1. Push the rear view mirror all the down carefully to expose the back plastic wire feed channels. Slide the top one down, then pry it carefully off. Again, pry the second lower moulding off as well.
2. You should see a white molex plug that feeds 4 wires to the rear view mirror assembly, this supplies power for the compass display and the auto dimmimg feature.
3. Unplug this connector by pushing the locking tabs in. You will see that the two outside wires are black and white/black stripe. The Black one is positive and the white/black stripe is negative. This is your power tap point.
4. What I did at this point is to remove a small white wire pin connector bridge clip that exposes the individual crimp pins . I slid a 26 gauge wire into each power wire I used into the top hole of the female pin (remove the insulation first to minimize diameter) then replaced the bridge clip to hold the wires in place. Push the connector back into the male end. Then solder or splice the connector for the radar detector on the loose wires (about 12" to 16" should be plenty of length).
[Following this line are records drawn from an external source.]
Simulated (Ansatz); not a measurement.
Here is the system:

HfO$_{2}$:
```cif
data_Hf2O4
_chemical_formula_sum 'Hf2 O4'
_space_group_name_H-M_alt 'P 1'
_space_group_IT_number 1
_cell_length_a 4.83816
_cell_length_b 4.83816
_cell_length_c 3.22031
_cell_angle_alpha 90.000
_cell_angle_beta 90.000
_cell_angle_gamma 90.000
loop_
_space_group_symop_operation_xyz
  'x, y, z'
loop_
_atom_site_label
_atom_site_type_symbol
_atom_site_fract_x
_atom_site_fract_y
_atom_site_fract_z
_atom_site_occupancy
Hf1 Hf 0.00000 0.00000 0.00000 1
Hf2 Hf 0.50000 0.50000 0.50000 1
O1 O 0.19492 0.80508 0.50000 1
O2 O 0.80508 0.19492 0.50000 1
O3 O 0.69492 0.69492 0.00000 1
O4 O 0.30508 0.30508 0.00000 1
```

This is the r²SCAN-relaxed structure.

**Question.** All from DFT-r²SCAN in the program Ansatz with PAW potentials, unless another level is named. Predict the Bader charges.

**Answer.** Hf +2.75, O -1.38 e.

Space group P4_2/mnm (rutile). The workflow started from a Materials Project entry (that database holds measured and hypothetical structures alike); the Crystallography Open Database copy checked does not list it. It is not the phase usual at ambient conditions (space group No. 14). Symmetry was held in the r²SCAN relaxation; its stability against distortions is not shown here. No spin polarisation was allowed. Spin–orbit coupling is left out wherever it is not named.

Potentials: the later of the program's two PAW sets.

5. Push the excess wire up underneath the ceiling headliner to hide the wires. Route the detector plug either left or right of the mirror for the detector. Replace both plastic wire channel cap and move the mirro back in place. Done! Nice and neat.
6. Power source is only on when the car is on. My detector pulls about 200 to 400ma worth of current and this additional load has not seemed to affect any of the mirrior functions.
1. Push the rear view mirror all the down carefully to expose the back plastic wire feed channels. Slide the top one down, then pry it carefully off. Again, pry the second lower moulding off as well.
2. You should see a white molex plug that feeds 4 wires to the rear view mirror assembly, this supplies power for the compass display and the auto dimmimg feature.
3. Unplug this connector by pushing the locking tabs in. You will see that the two outside wires are black and white/black stripe. The Black one is positive and the white/black stripe is negative. This is your power tap point.
4. What I did at this point is to remove a small white wire pin connector bridge clip that exposes the individual crimp pins . I slid a 26 gauge wire into each power wire I used into the top hole of the female pin (remove the insulation first to minimize diameter) then replaced the bridge clip to hold the wires in place. Push the connector back into the male end. Then solder or splice the connector for the radar detector on the loose wires (about 12" to 16" should be plenty of length).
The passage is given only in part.